Re: "Essenes wrote Dead Sea Scrolls?"
by
graham1968
06/25/2008, 9:27 AM #
The "Essenes wrote (the) Dead Sea Scrolls?" - I'd like to know what, exactly, an Essene is? As a student of ancient history I was fortunate enough to work with the Belgian scholar Baduion Descharneaux (I hope he can forgive the spelling) on the horoscope scroll found in 4QA. It is a horoscope in the style of a typical Greek horoscope of the first century, if you will. That it matches some description of the Messiah is not stated. It could quite easily be an, albeit, odd, representation of the concept of a longed for 'hero', or align itself to the typical Greek classical notion that the past was glorious, the present is bad, and the future is only going to get worse - except.... Perhaps it conveys some hope. Maybe, even, it is Jewish in intention? Who knows.

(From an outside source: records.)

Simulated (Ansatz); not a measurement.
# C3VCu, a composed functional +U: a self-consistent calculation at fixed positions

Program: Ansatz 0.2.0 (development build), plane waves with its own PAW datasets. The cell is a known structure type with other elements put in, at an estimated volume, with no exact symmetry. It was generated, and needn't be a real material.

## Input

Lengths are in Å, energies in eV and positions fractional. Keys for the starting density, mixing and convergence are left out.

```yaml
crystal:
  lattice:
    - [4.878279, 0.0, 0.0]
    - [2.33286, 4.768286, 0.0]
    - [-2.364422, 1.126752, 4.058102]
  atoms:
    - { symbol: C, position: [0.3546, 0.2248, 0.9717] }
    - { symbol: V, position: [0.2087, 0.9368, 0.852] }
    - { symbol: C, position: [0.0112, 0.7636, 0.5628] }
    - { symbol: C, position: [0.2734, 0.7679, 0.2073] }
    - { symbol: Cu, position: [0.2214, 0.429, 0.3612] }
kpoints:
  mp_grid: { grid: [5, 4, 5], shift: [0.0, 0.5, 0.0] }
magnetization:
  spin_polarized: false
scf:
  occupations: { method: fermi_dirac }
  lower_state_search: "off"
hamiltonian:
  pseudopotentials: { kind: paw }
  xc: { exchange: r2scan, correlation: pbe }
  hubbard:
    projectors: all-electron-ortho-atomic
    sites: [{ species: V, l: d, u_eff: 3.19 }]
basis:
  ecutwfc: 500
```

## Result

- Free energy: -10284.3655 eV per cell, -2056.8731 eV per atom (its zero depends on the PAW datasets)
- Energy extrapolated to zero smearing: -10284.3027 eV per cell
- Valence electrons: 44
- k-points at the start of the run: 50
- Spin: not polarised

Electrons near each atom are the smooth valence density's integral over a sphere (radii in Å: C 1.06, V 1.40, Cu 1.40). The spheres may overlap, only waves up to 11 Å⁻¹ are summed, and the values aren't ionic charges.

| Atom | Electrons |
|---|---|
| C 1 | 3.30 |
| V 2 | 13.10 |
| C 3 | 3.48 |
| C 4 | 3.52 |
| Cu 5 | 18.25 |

What it is not, is a work generated, or even venerated, by any kind of Jewish group, that I know of, opposed to the Roman or the Greek world. It denies two theories. Firstly, these were not the writings of a sectarian, so called Essene, community. Secondly, it is doubtful that this group hid the scrolls and went on to die on Masada - if the writings belonged to their corpus of literature, why would zealots have ever had such a scroll as this Greek-style horoscope in their keep. This is why Strugnel's hypothesis (Essenes) makes no sense, but also why Eisenman's, equally, lacks validity.
The monastic style Essene is alien to the world of first century Palestine, but what is not, I think, is something more simple and more human. The notion of preservation. Trouble is brewing. 'Let's put what is most important somewhere safe'. That is it. And that means as much of it as we can. Nobody vetted these manuscripts, this explains the diversity of scrolls, they just took, over a relatively short period of time, what they could lay their hands on - probably with some degree of powerful patronage - and squirelled it away. The patron did not survive and the others said nothing as they had been charged to do. Whoever that patron was he is the DeMedici of that time, surely.
I believe two points bear this theory out: The inacessibility of the caves and the care and time taken to store the scrolls, which was time consuming and ultimately a destructive element. In essence, I believe, this was purely and simply and act of preservation by persons, historically, unknown.
The fault of modernist historians is that they inherently believe that the bigger the find the more important it has to have been as an event in the past. This is nonsense. Why should the hiding of the scrolls belong to a particular important group, rather than what I have described. Certainly it should correlate to a period of strife, but why anything, in terms of identity, more than that.
All history is subjective interpretation, however, imaginations run wild when it comes to finding something big. This is childish, like children believing fools gold is real, and then saying that this place was where miners used to live in tents. What comes next are stories about those 'actual' miners.